She was trapped.
Like so many other victims of domestic violence, Wanda Rosa was powerless to separate herself from the abuser who murdered her last week as their 4-year-old lay beside her, begging his father to stop strangling her.
From the outside, it looks like Rosa had choices during her years of misery. And it looks like she made the wrong ones. Several times, when police and courts intervened to hold Emilio Delarosa responsible for the heinous things he’d done to her, he coerced Rosa into doing things that benefited him. She modified restraining orders to allow him contact, for example, after he pleaded for a relationship with his son.
Even after Delarosa held a gun to her head, choked her, and threatened to kill her and her family in 2012, Delarosa persuaded Rosa not to testify against him, according to transcripts of telephone calls between them. As a result, Delarosa served only four years after pleading guilty to attempted murder and other charges. When Rosa took the child to see her abuser in prison in October 2015, Delarosa threatened her again. She was so afraid, she told friends, she was considering leaving the state. She got another restraining order.
But in July of this year, Rosa modified that order, too, to allow Delarosa, now free, to see his son.
This dangerous pattern might seem mystifying, but Rosa made the kinds of choices — if they are choices at all — abuse victims make every single day. Accomplished tormentors like Delarosa strip away their victims’ agency, isolating them from friends and family, monitoring their every word and move. They make them feel worthless, helpless, and morbidly dependent.
Maybe we’d like to think we’d just flee in Rosa’s situation — take our children and head to an emergency shelter, or leave the state altogether. But it takes time and money and confidence to start a whole new life, and Rosa possessed none of those. She depended on Delarosa’s mother — who wanted her son freed — for money. And sometimes, running away means leaving everybody who loves you. Leaving can seem like moving to Mars.
These are the things that imprison victims in abusive cycles, making them more likely to give monsters second chances, and even third and fourth ones.

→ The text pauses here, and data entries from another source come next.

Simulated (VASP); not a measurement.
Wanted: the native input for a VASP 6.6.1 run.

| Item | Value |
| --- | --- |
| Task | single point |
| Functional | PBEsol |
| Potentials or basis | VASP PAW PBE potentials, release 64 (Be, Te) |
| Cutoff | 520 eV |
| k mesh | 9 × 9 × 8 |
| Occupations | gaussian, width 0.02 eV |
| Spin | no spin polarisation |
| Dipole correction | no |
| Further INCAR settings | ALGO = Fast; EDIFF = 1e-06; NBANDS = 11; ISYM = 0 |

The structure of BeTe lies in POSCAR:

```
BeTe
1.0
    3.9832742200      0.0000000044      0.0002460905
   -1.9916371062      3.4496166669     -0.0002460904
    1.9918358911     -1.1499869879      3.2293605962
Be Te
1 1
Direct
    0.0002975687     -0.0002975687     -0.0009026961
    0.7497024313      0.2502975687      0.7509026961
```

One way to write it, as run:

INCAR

Life with an abuser is ruled by a simple mantra: “Don’t make him even angrier.’’ Renewing a restraining order or testifying in court can sometimes put victims in more danger, enraging their abusers. Documents show Rosa was afraid a long prison sentence would make Delarosa more likely to come after her when he got out. Sometimes, and this is truly messed up, victims will choose to have contact with their partners so they can keep an eye on them, to better gauge how much danger they’re in. Introduce children, and the decisions grow even more gut-wrenching.
Every path is perilous.
Since Jared Remy murdered Jennifer Martel in the presence of their young daughter in 2013 — in a case eerily similar to this one — new laws have made it easier to crack down on abusers. Courts and prosecutors have redoubled their efforts to make sure domestic abuse victims get the protection they need. When a victim comes into a courtroom, the best judges try to connect them with services. The luckiest find advocates who can walk them through the process, help them think through the dangers they face, and how best to protect themselves.
But ultimately, courts defer to the wishes of victims in domestic abuse cases. Compromised though they may be, victims usually know their abusers better than anyone. And so the courts deferred to Wanda Rosa — abused, broken, and facing impossible options.
It’s unclear how much safer she would have been if she’d chosen another way. A man as execrable as Delarosa was unlikely to be deterred by a restraining order. More prison time almost certainly would not have weakened his resolve to destroy someone he clearly saw as his property.
That’s the most disturbing possibility: that all the protections we could give this woman would not have saved her.